Editorial
Before December 10 Rerun Polls In Rivers
Barring any hitches, the long awaited rerun National Assembly and House of Assembly elections will hold in some local government areas and wards of Rivers State on Saturday, December 10, 2016.
According to the Independent National Electoral Commission (INEC), the elections will hold in 1,840 units in eight local government areas of Andoni, Asari-Toru, Bonny, Eleme, Etche, Gokana, Khana and Oyigbo. The successful conduct of the rerun elections in these areas would ultimately conclude a process which started in April, 2015, when general elections were initially held across the country.

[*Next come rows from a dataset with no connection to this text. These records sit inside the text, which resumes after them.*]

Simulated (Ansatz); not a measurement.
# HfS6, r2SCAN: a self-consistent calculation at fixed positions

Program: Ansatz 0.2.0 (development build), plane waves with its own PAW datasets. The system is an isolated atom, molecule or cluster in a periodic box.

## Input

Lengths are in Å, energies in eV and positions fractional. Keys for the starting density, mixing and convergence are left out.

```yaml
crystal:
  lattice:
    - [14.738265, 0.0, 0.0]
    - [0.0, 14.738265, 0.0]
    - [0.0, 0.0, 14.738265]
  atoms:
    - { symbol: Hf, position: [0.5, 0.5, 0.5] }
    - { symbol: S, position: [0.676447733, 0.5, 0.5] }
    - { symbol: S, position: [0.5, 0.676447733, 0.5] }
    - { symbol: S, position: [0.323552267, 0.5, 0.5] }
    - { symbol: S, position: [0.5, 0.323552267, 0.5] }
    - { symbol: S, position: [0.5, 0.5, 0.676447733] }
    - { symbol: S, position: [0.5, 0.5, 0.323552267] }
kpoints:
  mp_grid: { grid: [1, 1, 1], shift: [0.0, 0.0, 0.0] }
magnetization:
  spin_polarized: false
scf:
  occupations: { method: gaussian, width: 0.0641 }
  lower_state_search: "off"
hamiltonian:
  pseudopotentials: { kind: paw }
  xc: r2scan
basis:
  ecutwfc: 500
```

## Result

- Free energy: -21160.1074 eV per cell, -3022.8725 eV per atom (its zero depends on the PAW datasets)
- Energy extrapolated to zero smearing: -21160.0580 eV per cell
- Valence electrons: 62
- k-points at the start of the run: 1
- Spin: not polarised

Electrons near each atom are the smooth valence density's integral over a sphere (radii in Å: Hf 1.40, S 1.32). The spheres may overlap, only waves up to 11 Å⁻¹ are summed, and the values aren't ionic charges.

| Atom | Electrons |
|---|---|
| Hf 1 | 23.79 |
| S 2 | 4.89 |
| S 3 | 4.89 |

Following the nullification of elections of all the three Senatorial seats in Rivers State and several others in the House of Representatives and the State House of Assembly by an Appeal Court sitting in Abuja in December, 2015, a fresh window was created for INEC to conduct rerun elections on March 19, 2016 to fill the vacant seats in the State. But after announcing some of the results of the elections, it declared several others inconclusive including the results of all the three Senatorial seats and some in the House of Representatives and the State House of Assembly.
Since March, 2016, these seats have remained vacant, as INEC had cited insecurity as reason for its inability to conclude the rerun elections and had on several occasions postponed the elections, thereby denying Rivers State representation in the Natural Assembly, especially the Senate.
It, however, took the intervention of the Senate and the House of Representatives, which separately passed resolutions on the issue for INEC to have a re-think, and conclude the polls.
From every indication, the stage is now set for the elections to hold on Saturday, if the remarks of the INEC Resident Electoral Commissioner for Rivers State, Elder Aniedi Ikiowak is anything to go by. Ikiowak was quoted to have said that INEC had commenced the movement of non-sensitive electoral materials to the respective local government areas where the polls will hold and that the electoral umpire had commenced the training of adhoc staff for the exercise.
Similarly, the police hierarchy in Abuja was also reported to have deployed 20,000 men, three helicopters and 20 gun boats for the elections. These are indeed, encouraging signals to pull Rivers State out of the political doldrums after 18 months due largely to INEC’s less than impressive conduct.
INEC’s repeated postponement of the polls smacks of incompetence, unpreparedness and bias in the discharge of its constitutional responsibilities. Now, the onus is on INEC to prove that those assumptions are untrue and manifestly so by being truly independent and neutral; and show to the world that it is capable of conducting free, fair and credible elections in Rivers State.
The Rivers scenario may have questioned INEC’s ability to conduct credible elections in the 36 States since it has allowed the rerun polls in the state to linger for over 10 months. This state of affairs is indeed shameful and an affront on our nascent democracy. Thus, this is the time for INEC to rise above pettiness and redeem its battered image. Nothing short of free, fair and credible polls would calm frayed nerves in Rivers.
It is, therefore against this backdrop that The Tide urges INEC, all stakeholders, political parties, politicians, voters and security agencies to play by the rules, to ensure free, fair and credible rerun elections on Saturday. If the contestants truly love Rivers State as they claim, this is the time to reclaim the state from the throes of political instability and depravity and assist Governor Nyesom Wike to re-order the state to the path of prosperity, development, peace and security.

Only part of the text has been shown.